We Can't Secede

I get it.

Like most progressive West Coast Americans, I'm grief-stricken at what's happening to my country, horrified that so many who consider themselves patriots could vote for a racist misogynist authoritarian windbag, and furious that our antiquated electoral system awarded the most powerful office in the world to a man who actually received far less than even a plurality of the popular vote. As with my long-standing beef with United Methodism, this leads me, like so many in my circle, to contemplate seceding: taking our vital economy, our big-hearted people, our earth-friendly attitude, and letting the xenophobic rural remainder fend for themselves. Let's see how well they do without us.

There's nothing new about this idea. Various configurations of West Coast states (sometimes including British Columbia), joined together as a nation of their own, have been floated by futurists and environmentalists going well back into the last century. The result goes by a variety of names: Pacifica, Cascadia, Ecotopia. The impetus for secession is typically that our side of the country is fed up with taking orders from people who don't share our values or ideals.

It's comforting to imagine what it would be like to simply cut ourselves off from all those people who've made such a horrible decision. Of course, we'd have to maintain sister-nation ties with Atlantica, the East Coast corollary of our push for independence. It's even more delightful to imagine what would become of our embarrassing President-Elect, as both his permanent address and the White House would be part of Atlantica. Perhaps he could move the government to Idaho Falls. They love him there.

But here's the problem with secession--or, if we're really thinking about West Coast and East Coast republics breaking away, what we should really call partition: who's in and who's out.

Looking at the electoral map, it's tempting to think that the nation breaks down neatly into blue and red states:
The problem with this approach--and, as noted earlier, with the whole American electoral system--is that it's nowhere near that neat. There are plenty of red states on the map that should have been blue, according to polling right up to Election Day. At the same time, there are blue states that were much closer than was expected. And while Hillary Clinton did receive a majority of the popular vote (estimated to be somewhere between 1-2%, once all absentee ballots are counted), most of her margin comes from a few population centers: New York City, much of California, and Washington state. Yes, we of the Pacific Northwest did give her substantial majorities, but even here--and yes, even in New York City and Southern California--there are sizable segments of the population who voted for Trump. Travel a short distance outside any of our urban areas, and the Trump numbers go up. Cross the mountains to our high desert communities, and you've got large portions of all three West Coast states that voted, by substantial majorities, for Trump. If we're really going to separate ourselves from Trump Nation, we have to ask ourselves if we're going to take our beautiful rural regions with us. And if we do, will they go willingly?

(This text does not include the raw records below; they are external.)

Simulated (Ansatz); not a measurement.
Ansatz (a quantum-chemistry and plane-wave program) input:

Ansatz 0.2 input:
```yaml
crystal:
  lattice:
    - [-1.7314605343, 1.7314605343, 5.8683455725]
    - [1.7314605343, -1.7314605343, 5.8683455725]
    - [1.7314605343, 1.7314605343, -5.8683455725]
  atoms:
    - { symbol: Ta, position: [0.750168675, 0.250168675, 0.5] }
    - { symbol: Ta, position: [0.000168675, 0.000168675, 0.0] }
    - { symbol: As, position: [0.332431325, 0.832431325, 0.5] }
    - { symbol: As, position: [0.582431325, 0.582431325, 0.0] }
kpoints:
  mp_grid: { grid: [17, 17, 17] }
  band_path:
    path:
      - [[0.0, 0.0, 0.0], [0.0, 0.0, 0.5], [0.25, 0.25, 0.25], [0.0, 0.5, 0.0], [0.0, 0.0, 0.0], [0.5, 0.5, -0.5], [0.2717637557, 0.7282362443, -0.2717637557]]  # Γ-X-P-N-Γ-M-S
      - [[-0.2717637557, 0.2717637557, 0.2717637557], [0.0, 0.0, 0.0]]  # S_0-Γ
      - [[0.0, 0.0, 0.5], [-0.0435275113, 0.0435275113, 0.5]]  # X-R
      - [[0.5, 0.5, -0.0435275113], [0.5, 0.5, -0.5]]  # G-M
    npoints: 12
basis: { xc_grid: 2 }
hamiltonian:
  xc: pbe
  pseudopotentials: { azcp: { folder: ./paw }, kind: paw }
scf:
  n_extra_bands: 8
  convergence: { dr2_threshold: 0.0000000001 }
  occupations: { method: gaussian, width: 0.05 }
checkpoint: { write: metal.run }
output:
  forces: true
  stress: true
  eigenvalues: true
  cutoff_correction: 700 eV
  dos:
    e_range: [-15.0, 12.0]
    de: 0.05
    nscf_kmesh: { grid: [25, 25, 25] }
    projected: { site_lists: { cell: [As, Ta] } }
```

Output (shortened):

Look at that red/blue map again. Does it remind you of anything you might have studied in, say, world history, ca. 1947? Anything like, oh, this:
Just in case you're rusty on your post-colonial history, or haven't seen Gandhi since it came out, here it is in a nutshell: India under British rule was a land of religious diversity, birthplace of Buddhism, home to Hindus, Sikhs, Jains, and Muslims. Members of all these faiths banded together to peacefully rise up against the colonial authorities, and in 1947, India became independent. Almost immediately, Muslims and Hindus turned on each other, and in the end, there was no way to hold the nation together: Muslims migrated to regions in which they were already the majority of the population, while Hindus migrated to the larger central Indian republic. The Muslim homelands became Pakistan. Interfaith violence took thousands of lives, and millions of people were displaced. Relations between India and Pakistan are still tense seven decades later, with both nations maintaining nuclear arsenals as a mutual deterrent.

That, my friends, is what secession really looks like: not the progressive ecological paradise of Cascadia, but the bloody ethnically cleansed tragedy of India/Pakistan.

There are people in my neighborhood who voted for Trump. I don't believe there are any members of my family who did, but I have at least a few friends who probably did (they're keeping quiet, so it's hard to be sure). Incidents of racial violence have been committed in urban areas across the United States, places where large majorities voted Democrat. There are a lot of Trump followers out there, even in our precious West Coast progressive cities. Unless we want to become the next India, the next Yugoslavia, we cannot start forcing people to relocate, no matter how reprehensible their taste in Presidential candidates might be.

There's a larger point here: staying united, even in the face of deep moral and cultural divisions, is what makes us American. It's the cause Abraham Lincoln gave his life for. It's the reason losing Presidential candidates, whether Democrat or Republican, always pledge to support the victor. The diversity of this nation is what makes it strong.

Normally when we talk about diversity, we've got minorities in mind: persons of color, people whose native tongue is not English, the whole LGBTQ rainbow. There is a deeper diversity at the root of American exceptionalism, however: that of ideas. I know, faced with a President-elect whose approach to ideas he dislikes is to threaten violation of Constitutionally protected freedoms, it's tempting to scoff at how real that diversity is; and yet, nations have divided over ideas far less significant than those separating Clinton and Trump supporters.

What we don't want to, yet very much have to, face is this simple truth: many well-meaning people voted for Donald Trump, and chances are very good that we all know at least a few of them. We have to go on living and working beside these people. As much as we might want to build a spite fence running from Spokane to San Diego, this land is OUR land. Not my land, not your land, our land. All of us together. In the dark days ahead, we'll need to keep reminding ourselves of that fact, even as those of us who lost so much in this election work to mitigate, even reverse, the deleterious effects the incoming administration will have on the peace and well-being of our entire population.

As we do, they're going to find that we're also decent people, that, in fact, we care deeply about their well-being. That in itself will almost certainly put a dent in support for the Trump administration. It will also most likely bring us together with other like-minded individuals, and begin the work of promoting our next candidate for President. If Trump stays true to his nepotistic, race/gender/faith-baiting, deeply corrupt ways, people will be wishing they could vote him out at the midterm election break. Let's make sure we continue to go high, however low they may descend to in their own assaults on civility. At some point, Republicans will begin paying attention to who the genuinely grown-up candidate is.